Gary McDaid (left) fined for cigarette smuggling and Seamus McLaughlin jailed for 12 years for having lethal mortar bombs shipped from Donegal

Gary McDaid (left) fined for cigarette smuggling and Seamus McLaughlin jailed for 12 years for having lethal mortar bombs shipped from Donegal

THE North’s Police Service is in the dock today over revelations an undercover officer crossed the border into Donegal to follow dissident republican suspects without apparent permission from Gardai.

A solicitor has said the covert officer – codenamed Oscar 401 – travalled 800 metres into Donegal from Derry to pursue dissident republican suspects Seamus McLaughlin and Gary McDaid.

The cross-border incursion emerged after the officer refused to give evidence against McDaid for possession of the mortars in March 2013 unless a court granted him anonymity.

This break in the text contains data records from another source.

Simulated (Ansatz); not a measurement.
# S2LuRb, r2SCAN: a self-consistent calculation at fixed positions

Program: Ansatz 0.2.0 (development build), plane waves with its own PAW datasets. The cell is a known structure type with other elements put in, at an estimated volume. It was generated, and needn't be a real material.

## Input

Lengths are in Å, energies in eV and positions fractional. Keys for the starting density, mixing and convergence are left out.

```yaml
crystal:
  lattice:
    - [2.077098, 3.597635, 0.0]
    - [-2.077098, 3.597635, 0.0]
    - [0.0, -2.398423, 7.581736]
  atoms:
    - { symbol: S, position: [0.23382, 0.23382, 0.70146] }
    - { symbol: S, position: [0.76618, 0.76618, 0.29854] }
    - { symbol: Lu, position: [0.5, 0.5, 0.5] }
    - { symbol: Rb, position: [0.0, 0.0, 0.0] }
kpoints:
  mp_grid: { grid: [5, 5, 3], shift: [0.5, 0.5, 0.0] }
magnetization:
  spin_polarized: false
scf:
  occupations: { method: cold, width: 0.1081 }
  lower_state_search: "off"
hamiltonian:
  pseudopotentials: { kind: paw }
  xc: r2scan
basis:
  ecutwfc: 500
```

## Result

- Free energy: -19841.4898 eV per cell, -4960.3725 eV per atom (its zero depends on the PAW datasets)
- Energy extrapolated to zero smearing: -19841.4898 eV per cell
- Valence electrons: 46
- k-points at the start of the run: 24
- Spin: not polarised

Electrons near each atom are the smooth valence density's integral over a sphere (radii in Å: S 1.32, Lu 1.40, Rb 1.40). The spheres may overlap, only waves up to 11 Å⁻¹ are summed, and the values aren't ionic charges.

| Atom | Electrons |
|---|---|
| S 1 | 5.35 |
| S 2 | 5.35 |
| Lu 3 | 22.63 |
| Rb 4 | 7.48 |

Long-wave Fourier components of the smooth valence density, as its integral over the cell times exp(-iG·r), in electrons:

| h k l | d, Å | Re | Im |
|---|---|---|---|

After the order was not granted, the prosecution decided to drop the mortar bomb charges and instead McDaid pleaded guilty to the offence of smuggling cigarettes and was fined £300 on Tuesday in what the judge described as a bizarre and saying it had reached a “novel conclusion”.

His solicitor Ciaran Shiels has written to the Departments of Justice and Foreign Affairs in Dublin to raise concerns about the unlawful PSNI incursion.

Mr Shiels said today: “Given the nature of the operation in which the police were involved, it seems reasonable to assume that all PSNI officers would have been armed, although none of them refer to it in any of their statements.

“I have therefore raised the offices of Justice and Foreign Affairs in Dublin whether any consents were given to allow the PSNI to operate in Donegal at this time.

“And if no consents were provided, what the southern authorities intend to do about the matter. It should be investigated.

“I await their response,” added Mr Shiels.

Oscar 401 – a cipher given by prosecutors to protect his covert cover being blown – was one of a number from the PSNI’s Surveillance Unit deployed in March 2013.

It followed an intelligence tip-off from an informant that dissident republicans were moving a bomb-laden Citroen Berlingo van from Donegal into Derry to target a police station.

When the van was rammed by covert cops, officers found that a hole had been cut in the roof of the van and four primed mortars were in a state of readiness to be launched on the police station in Derry’s Strand Road.

McLaughlin, the driver of the van, was given a 12 year prison sentence last November after pleading guilty to possessing the deadly mortars with intent to endanger life.

McDaid, who drove a mortar bike ‘in convoy’ behind the van along the Letterkenny Road from Donegal into Derry, denied any involvement in the planned attack.

He maintained that he always believed McLaughlin was smuggling cigarettes across the border.

His solicitor says that Irish and British authorities have refused to reveal details of any cross border incursion or security operation, including whether An Garda Siochana or MI5 were involved in assisting in a surveillance operation.

The cross border incursion by British police has also been raised with the office of the Police Ombudsman in the North.

A spokesman said today: “We are currently considering the case.”

It is likely the illegal incursion will be raised in the Dail in the coming weeks by local TDs.